Wide Character Constants (GNU C Language Manual)

12.10 Wide Character Constants

A wide character constant represents characters with more than 8 bits of character code. This is an obscure feature that we need to document but that you probably won’t ever use. If you’re just learning C, you may as well skip this section.

The original C wide character constant looks like ‘L’ (upper case!) followed immediately by an ordinary character constant (with no intervening space). Its data type is wchar_t, which is an alias defined in stddef.h for one of the standard integer types. Depending on the platform, it could be 16 bits or 32 bits. If it is 16 bits, these character constants use the UTF-16 form of Unicode; if 32 bits, UTF-32.

There are also Unicode wide character constants which explicitly specify the width. These constants start with ‘u’ or ‘U’ instead of ‘L’. ‘u’ specifies a 16-bit Unicode wide character constant, and ‘U’ a 32-bit Unicode wide character constant. Their types are, respectively, char16_t and char32_t; they are declared in the header file uchar.h. These character constants are valid even if uchar.h is not included, but some uses of them may be inconvenient without including it to declare those type names.
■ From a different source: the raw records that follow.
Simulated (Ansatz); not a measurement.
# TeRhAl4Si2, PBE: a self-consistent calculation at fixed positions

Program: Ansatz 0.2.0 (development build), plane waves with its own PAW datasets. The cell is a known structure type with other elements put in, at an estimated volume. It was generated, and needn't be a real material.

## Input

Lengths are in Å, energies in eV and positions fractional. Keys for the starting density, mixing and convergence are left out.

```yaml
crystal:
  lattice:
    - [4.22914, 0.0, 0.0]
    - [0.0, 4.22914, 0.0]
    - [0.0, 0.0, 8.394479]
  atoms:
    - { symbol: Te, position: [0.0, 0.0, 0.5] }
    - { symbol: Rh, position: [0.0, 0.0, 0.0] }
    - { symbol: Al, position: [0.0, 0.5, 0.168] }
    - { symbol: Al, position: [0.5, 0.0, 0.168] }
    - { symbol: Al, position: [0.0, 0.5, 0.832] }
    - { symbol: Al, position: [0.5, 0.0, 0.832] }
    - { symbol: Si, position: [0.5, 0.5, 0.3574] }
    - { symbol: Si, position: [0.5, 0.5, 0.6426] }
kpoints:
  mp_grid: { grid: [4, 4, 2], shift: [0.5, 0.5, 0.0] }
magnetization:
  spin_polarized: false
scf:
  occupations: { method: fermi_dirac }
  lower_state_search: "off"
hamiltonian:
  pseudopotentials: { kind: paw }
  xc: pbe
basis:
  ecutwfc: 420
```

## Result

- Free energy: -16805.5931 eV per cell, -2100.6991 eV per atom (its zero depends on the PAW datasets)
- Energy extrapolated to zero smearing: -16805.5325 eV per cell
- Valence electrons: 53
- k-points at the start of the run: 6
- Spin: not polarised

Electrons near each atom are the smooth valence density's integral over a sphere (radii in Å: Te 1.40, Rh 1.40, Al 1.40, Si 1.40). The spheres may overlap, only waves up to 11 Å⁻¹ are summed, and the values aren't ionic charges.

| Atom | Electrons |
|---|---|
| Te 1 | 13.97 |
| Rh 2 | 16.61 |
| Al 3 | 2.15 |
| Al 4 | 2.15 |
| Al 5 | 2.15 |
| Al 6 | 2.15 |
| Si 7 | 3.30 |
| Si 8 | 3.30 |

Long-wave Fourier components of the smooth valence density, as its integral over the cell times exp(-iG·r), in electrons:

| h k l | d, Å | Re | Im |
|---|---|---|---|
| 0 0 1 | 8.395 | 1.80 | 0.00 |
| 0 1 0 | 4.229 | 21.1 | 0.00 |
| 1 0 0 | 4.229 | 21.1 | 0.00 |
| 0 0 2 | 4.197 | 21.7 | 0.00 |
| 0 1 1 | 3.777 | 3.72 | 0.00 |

The character represented in a wide character constant can be an ordinary ASCII character. L'a', u'a' and U'a' are all valid, and they are all equal to 'a'.

In all three kinds of wide character constants, you can write a non-ASCII Unicode character in the constant itself; the constant’s value is the character’s Unicode character code. Or you can specify the Unicode character with an escape sequence (see Unicode Character Codes).